Can we still call photography a young market in the art world? If we look back to the 17th century sales of paintings, drawings, and antiquities, yes, obviously, but also, there is enough work still on the market that most photography sales can offer a quite comprehensive survey of whatever field they may occupy. In addition, unplanned events, like the offering of entire collections or major parts of collections—hardly an anomaly in these times—can skew the fundamentally random historical balance of the market in fascinating directions. Bloomsbury New York’s latest auction presents a wealth of famous images by renowned photographers of the past as well as some less familiar work by those same household names who still dominate the photography market, another sign that it is still in its youth. But in photography as in the venerable market for fine prints—wherever multiples come into play—there are favorite subjects as well as favorite creators.
In this sale, along with Adams, Avedon, the Bechers, Bourke-White, Brandt, Brassaï, Callahan, both Capas, Cartier-Bresson, Eisenstaedt, Frank, Friedlander, Gibson, Kertész, Mapplethorpe, Meatyard, Michals, Salgado, Siskind, Struth, Sudek, and Winogrand, to give only a sample, you will find an astonishing group of works by Weegee, from the collection of the filmmakers, Suzanne and Hugh Johnston, who acquired the photographs in the late 1950’s while they were collaborating with the photographer on various projects and became friends. The Johnstons made a documentary about him called “Walking with Weegee,” which was screened on October 2nd at a reception held to celebrate the sale. Their collection is the largest private collection of Weegee’s late work in the world.

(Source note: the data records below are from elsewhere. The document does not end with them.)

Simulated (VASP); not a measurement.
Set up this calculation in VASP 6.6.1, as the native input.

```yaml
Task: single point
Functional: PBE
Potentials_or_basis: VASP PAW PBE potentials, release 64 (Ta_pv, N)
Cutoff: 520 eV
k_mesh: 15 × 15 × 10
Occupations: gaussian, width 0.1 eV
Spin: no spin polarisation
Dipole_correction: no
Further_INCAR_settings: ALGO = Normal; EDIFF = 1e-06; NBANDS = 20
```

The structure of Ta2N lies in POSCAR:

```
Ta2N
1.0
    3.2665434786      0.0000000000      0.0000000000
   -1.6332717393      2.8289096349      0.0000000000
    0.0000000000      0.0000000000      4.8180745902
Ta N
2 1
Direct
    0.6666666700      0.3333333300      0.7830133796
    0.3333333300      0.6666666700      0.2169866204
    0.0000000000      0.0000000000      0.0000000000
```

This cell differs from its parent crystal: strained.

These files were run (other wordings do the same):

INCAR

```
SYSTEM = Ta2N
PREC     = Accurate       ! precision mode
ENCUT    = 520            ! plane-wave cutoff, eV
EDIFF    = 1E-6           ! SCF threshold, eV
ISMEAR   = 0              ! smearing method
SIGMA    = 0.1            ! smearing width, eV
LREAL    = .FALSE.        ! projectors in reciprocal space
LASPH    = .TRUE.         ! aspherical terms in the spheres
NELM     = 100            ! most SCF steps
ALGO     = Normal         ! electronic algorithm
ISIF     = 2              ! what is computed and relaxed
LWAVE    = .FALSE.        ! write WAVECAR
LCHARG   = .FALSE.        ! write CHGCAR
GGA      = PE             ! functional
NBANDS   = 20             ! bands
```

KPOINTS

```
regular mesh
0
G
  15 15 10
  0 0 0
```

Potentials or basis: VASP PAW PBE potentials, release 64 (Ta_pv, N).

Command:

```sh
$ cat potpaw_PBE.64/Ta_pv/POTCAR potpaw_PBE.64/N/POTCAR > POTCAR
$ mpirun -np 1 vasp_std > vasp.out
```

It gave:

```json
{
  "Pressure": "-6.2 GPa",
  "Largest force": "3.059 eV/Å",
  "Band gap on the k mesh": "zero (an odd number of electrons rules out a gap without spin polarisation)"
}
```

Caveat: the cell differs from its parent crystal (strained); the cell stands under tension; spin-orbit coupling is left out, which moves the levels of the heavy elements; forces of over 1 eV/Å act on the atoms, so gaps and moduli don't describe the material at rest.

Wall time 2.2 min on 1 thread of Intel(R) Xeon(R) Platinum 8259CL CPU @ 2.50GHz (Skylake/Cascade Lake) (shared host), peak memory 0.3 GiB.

Weegee personifies the world of the Speed Graphic, flashbulbs, and the sensational journalism of the 1930’s and 40’s. Arthur Fellig took up his sobriquet—derived from the vernacular pronunciation of Ouija—after he had made himself famous as a freelance, who, seemingly clairvoyantly, consistently turned up at the right moment to catch a shot of a murdered gangster, a car crash, or some other seamy happening on the streets of New York. He was the master of the gritty news shot, which was directly shocking, but still printable in publications ranging from the tabloids to LIFE. His work had the look of the unvarnished truth, although he had no compunctions about enhancing the scene with some staged elements. He was a self-taught freelance with no particular pretensions to art, but the Museum of Modern Art began showing his work as early as 1943. Already by the end of the decade Weegee began to interest himself in technical experimentation and all sorts of manipulations, modestly referred to as “trick photography” at the time. By the time he met the Johnstons, Weegee had progressed far on this path.
The fifty prints in the sale include many facets of Weegee’s lively and inventive experimentation: his documentary photographs of Greenwich Village, where he lived then, the distortions, which were well known at the time from their publication in Vogue (July 1955), and even applied to fashion photography. In some of these his interest in surrealism is clear enough, while other, more abstract images of architecture and figures look ahead to Op-Art, as the catalogue points out. His entirely abstract pattern, “Maze,” is severe and beautiful. Equally striking are five of his rare works in color, which have never been on the market before. These are by no means contrived and are full of life and originality.
If any other figure among the 152 distinguished workers included in the sale stands out it is Richard Avedon. (I’ll have more to say about him soon in the context of Edward Steichen, who created the niche in which Avedon flourished, and Alen MacWeeney, who once worked as his assistant.) In a stunning black and white image made for Harper’s Bazaar in 1961, estimated at $20-30,000, Avedon captured the dancer Cyd Charisse, combining an almost overpowering animal athleticism and an elegance of design reminiscent of art deco. This fusion of spontaneity and artifice were among the unique qualities that made Avedon a great photographer. His “The Generals of the Daughters of the American Revolution, Washington D.C.,” from 1963 shows another side of his genius in its understated, biting wit, and immaculate, rhythmical composition. By contrast his portrait of the Chicago Seven, with its lively implementation of the same compositional principles, shows all the good humor of an informal family portrait, one of the rare good ones.
There is a haunting and surreal color image of a California sandstorm by Richard Misrach, also great nudes by Lee Friedlander, Lucien Clergue, and Bill Brandt, a striking street scene (possibly staged?) by Williams Klein, and Cartier-Bresson’s apocalyptic view of New York from Hoboken (1947), in which the waters of the Hudson splash through piles and ice. There is excellent Russian and Central European work, not only Sudek, but Boris Borisov as well. You will also find a plenty of LIFE photographs, many of them among the most famous, printed by LIFE or the photographers’ estates at later dates. I could mention many more. There are also some fine earlier photographs towards the end of the sale, as well as quite a few important photographic books, a reminder of what a great age the last half of the twentieth century was for these intelligent, beautifully designed collections.